Vermont Attractions

A Vermont Icon - The Barn

The Vermont Barn

The Vermont Barn is one of the most readily identified manmade objects on the Vermont landscape. It is symbolic and representative of Vermonts heritage as an agricultural based economy. For the earliest settlers in Vermont, the barn was the most important structure to be built. In most cases, the first generation barn far eclipsed the residential structure in terms of quality. Indeed, it was necessary for the storage of feed for the animals as well as their housing. 

As agricultural practices changed, so changed the needs and designs of the barns. Alternative practices led to such designs as the round barn. All the while, the Vermont barn served as the anchor for all that took place on the farm. Over the last 200 years, the uses of the barns have ranged from continuance of agricultural practices, to equestrian gentleman farm needs to a general catch all for the owner. 

The state of Vermont has fully recognized the importance of preserving the natural landscape and has also understood the necessity of preserving the barn as a symbol of our heritage. All people coming to visit as well as those of us living here have come to expect the barn as a vital element of our pristine landscape. As such, in 1992, the state of Vermont through the Agency of Commerce and Community Development established the Barn Grant. This program is responsible for the preservation and maintenance of hundeds of barns throughout the state. Assuring the future of our favorite icon. 

Posted by Wade I. Treadway


Wool - Vermonter's Winter Defense

Merino-Sheep-and-lambsI recall a few years ago driving a buyer around who shortly after we got underway, exclaimed "What's going on with this seat?" He was from the south and wasn't familiar with heated seats. After I explained, at the time, what a great option it was, he said " So that's how you Vermonter's survive winter." Heated car seats are one of hundreds of ways that Vermonter's deal with the colder temperatures of winter. One of the best ways to stay warm is to turn to yet another localvore product, wool.

Most people associate dairy and cheese production with the agricultural heritage of Vermont. Yet, the biggest impact on Vermont environmentally and economically was the huge expansion of sheep farming after the Civil War. Eighty percent of Vermont's landscape was cleared to provide grazing and hay for the vast herds of sheep. Woolen Mills were built wherever there was ample water power available. Vermont's wool production provided clothing, blankets and outer wear for a large segment of the country.

Vermont is once again recognized as being a leader in the production of wool and the manufacture of quality wool products. One of the oldest continuous makers of excellent wool products is Johnson Woolen Mills in Johnson, Vermont. Highly recognizable red checkered caps, jackets and even pants are the traditional hunter's garb. Their warmth and durability are the source of legend. Darn Tough socks in Northfield, Vermont are a favorite Vermont product. Available in many styles and weights, the socks fully live up to their name. So fully, that they come with a lifetime warranty that will replace any socks that wear out.

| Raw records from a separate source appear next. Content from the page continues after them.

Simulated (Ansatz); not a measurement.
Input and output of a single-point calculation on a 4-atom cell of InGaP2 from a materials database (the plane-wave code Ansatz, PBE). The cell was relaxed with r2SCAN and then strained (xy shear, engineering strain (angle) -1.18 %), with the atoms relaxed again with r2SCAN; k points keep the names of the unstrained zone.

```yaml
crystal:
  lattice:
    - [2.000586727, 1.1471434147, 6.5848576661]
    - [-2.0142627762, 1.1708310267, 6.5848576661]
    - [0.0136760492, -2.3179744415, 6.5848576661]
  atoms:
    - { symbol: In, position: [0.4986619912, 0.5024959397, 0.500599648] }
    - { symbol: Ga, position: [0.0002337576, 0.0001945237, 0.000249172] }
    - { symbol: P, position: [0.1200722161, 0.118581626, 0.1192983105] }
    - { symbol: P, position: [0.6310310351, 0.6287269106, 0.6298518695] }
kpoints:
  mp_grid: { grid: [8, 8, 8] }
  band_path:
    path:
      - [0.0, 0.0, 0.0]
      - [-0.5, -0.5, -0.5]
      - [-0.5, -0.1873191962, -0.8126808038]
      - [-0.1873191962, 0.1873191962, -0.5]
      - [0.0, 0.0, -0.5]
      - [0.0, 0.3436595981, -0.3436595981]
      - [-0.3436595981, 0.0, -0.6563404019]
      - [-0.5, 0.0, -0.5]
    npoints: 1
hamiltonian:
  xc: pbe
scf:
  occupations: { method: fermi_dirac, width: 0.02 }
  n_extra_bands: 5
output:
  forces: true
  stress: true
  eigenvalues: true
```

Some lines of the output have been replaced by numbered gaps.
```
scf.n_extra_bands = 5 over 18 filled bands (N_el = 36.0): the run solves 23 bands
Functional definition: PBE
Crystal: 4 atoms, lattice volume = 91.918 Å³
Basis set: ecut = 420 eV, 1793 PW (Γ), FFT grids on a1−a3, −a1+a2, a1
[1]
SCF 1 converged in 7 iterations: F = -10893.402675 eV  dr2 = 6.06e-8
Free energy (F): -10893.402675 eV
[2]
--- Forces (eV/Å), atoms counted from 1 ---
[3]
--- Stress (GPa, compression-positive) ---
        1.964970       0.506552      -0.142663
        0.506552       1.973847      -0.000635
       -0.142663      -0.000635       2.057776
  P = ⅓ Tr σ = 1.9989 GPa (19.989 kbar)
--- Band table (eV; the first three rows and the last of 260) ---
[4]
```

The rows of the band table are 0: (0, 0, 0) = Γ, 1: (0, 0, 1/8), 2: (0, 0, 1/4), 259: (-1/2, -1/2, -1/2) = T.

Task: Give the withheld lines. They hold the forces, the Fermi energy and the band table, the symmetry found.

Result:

One of the newest front runners of wool clothing is Ibex Outdoor Clothing. They have taken a proven raw product and have designed and manufactured some of the finest performing and stylish wool clothing to date. If you have the opportunity to be in Vermont this coming Friday 10/11 and Saturday 10/12, you owe yourself a treat by attending the Annual Ibex Tent Sale on the Green in Quechee, Vermont. This event has drawn devotees from all over the country for many years. Trying on an Ibex wool jacket on a crisp cool autumn day will make you wish for cold weather.

Posted by Wade I. Treadway

Vermont Country Stores During Foliage

Vermont is quite unique with it's seasons that are all so different and all so remarkable beautiful. Clearly my favorite in terms of inner reflection and stopping to appreciate all that surrounds us is Fall. The other morning I went out early to feed the horses and I had to put on my wool Ibex vest for the first time this season. The morning was crisp and that unmistakable cool clean air had a hint of the changes coming. The trees are ablaze in brilliant colors that can't help but deliver a sense of awe. There is an uncontrollable urge to completely embrace all that surrounds you and make it last forever.

How best to enjoy this Fall season? I always like to go for drives along back roads that I haven't visited in some time. Truly, the fall colors are magnificent where ever you go. I always like to drop into country stores as I travel Vermont. A great many of the rural towns in Vermont still depend tremendously on the General Store. Many throughout the state also contain the local Post Office. You will be sure to encounter a strong aroma of coffee and hopefully home baked goods upon entering. I like to recommend to my customers and clients that are visiting this time of year to plan to be in a village that features a good General Store around lunch time. Sandwiches and drinks will be waiting. It's also a way to interact with local Vermonters and fellow visitors, all of whom depend on the General Store for their quick needs. A good source to locate General Stores in the Vermont Alliance of Independent Country Stores. Their website has many, but not all, General Stores in Vermont listed.

As to what routes to take to view the foliage, it's really up to your individual wants. All of Vermont is very picturesque, and yet the foliage changes at different times of the season in different parts of the state. The best website to check is the Fall Foliage Report. There you will find what areas of the state and what roads are showing the most color. The only thing left to complete the fall picture, is a stop at a local farm stand for cider and donuts. It really doesn't get much better.